On Sun, Feb 19, 2012 at 4:44 AM, Mike Godwin
<mnemonic(a)gmail.com> wrote:
I think the article in The Chronicle of Higher
Education is a
must-read. Here you have a researcher who actually took pains to learn
what the rules to editing Wikipedia are (including No Original
Research), and who, instead of trying to end-run WP:NOR, waited years
until the article was actually published before trying to modify the
Haymarket article. To me, this is a particularly fascinating case
because the author's article, unlike the great majority of sources for
Wikipedia articles, was peer-reviewed -- this means it underwent
academic scrutiny that the newspapers, magazines, and other popular
sources we rely on never undergo.
I think the problem really is grounded in the UNDUE WEIGHT policy
itself, as written, and not in mere misuse of the policy.

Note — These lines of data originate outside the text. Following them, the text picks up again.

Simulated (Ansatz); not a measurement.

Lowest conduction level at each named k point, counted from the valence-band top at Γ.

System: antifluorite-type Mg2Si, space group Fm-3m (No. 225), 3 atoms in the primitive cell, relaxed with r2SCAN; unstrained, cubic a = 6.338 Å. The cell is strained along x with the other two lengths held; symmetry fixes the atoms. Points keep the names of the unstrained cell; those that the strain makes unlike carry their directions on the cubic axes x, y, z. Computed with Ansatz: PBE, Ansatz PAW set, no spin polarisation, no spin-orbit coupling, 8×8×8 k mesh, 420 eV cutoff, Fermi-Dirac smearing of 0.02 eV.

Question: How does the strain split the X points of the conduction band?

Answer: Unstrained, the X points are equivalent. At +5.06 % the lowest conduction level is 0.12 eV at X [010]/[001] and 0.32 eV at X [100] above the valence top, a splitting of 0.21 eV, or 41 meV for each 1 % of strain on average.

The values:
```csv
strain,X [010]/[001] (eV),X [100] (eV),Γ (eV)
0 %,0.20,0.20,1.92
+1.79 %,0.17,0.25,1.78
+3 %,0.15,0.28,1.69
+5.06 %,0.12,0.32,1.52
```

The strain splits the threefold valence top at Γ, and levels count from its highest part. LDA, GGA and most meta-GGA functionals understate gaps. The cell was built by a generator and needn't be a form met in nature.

Perhaps the policies can be improved, but they are written to stop bad
editing rather than to encourage good editing. I don't think that can be
changed. It's impossible to legislate good judgement, and it's judgement
that was called for with the Haymarket article.
Mike
It it is misapplied when rigorous new research is excluded. What is
needed is capacity make judgements based on familiarity with the
literature in the field. You can have that, as a academic in the field
might, or you can learn about it by reading literature in the field and
finding how how new research was received, reviewed and commented on.